“It amazes me how easy it is for things to change, how easy it is to start off down the same road you always take and wind up somewhere new. Just one false step, one pause, one detour, and you end up with new friends or a bad reputation or a boyfriend or a breakup. It’s never occurred to me before; I’ve never been able to see it. And it makes me feel, weirdly, like maybe all of these different possibilities exist at the same time, like each moment we live has a thousand other moments layered underneath it that look different.”

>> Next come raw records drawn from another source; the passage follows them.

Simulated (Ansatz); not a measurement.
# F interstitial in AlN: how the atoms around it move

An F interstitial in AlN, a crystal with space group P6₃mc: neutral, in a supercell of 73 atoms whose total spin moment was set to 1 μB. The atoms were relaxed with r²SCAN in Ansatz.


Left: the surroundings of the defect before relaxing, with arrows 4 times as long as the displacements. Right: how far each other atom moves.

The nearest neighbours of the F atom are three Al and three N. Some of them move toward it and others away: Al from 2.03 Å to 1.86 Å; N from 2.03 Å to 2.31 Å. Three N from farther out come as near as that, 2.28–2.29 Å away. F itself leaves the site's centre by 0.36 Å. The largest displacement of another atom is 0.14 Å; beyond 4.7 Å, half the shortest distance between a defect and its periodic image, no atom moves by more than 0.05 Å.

To be honest, I didn’t actually think I’d like this book. The plot sounded too predictable (having to do one day over and over again until you get it right) and reading the first chapter made me hate the main character. Sam Kingston, popular, pretty, has the boyfriend everyone wants, wakes up on ‘Cupid Day’ a day when everyone in the school is sent roses and whoever gets the most roses is considered the most popular. She and her clique go through they day as usual, being horrible to those less popular than them, joking about Sam losing her virginity and then going to a party thrown by a Kent, a childhood friend that Sam used to be close with but now ignores. The first time Sam goes through this day she is selfish and mean, not realizing how her actions (and the actions of her best friends) affect those around her.
That night, she dies.
And then she wakes up to the same day, all over again. At first when she realizes this, she becomes even more reckless and heartless. But when she dies again and small things change because of her choices, she begins to change too. She starts to see that even the smallest, harmless seeming choices can have consequences.
Its a fast paced story, especially after the first chapter which felt a bit slow to me (mostly because I wanted to smack Sam and her friends for being such mindless jerks.) After that, the story captured me and kept me until the end. I did become emotionally invested in Sam’s life. I was rooting for her to turn her life around and change her ending.
What I liked most was that this book isn’t really about happy endings or her ending up with the guy she should have been with all along (although we all do like to see the nice guys get noticed.) Its about Sam, a typical teenager, learning to make better choices and learning to be brave enough to be kind.
‘Before I fall’ ends leaving you feeling that you just witnessed something sad, beautiful and not to be missed.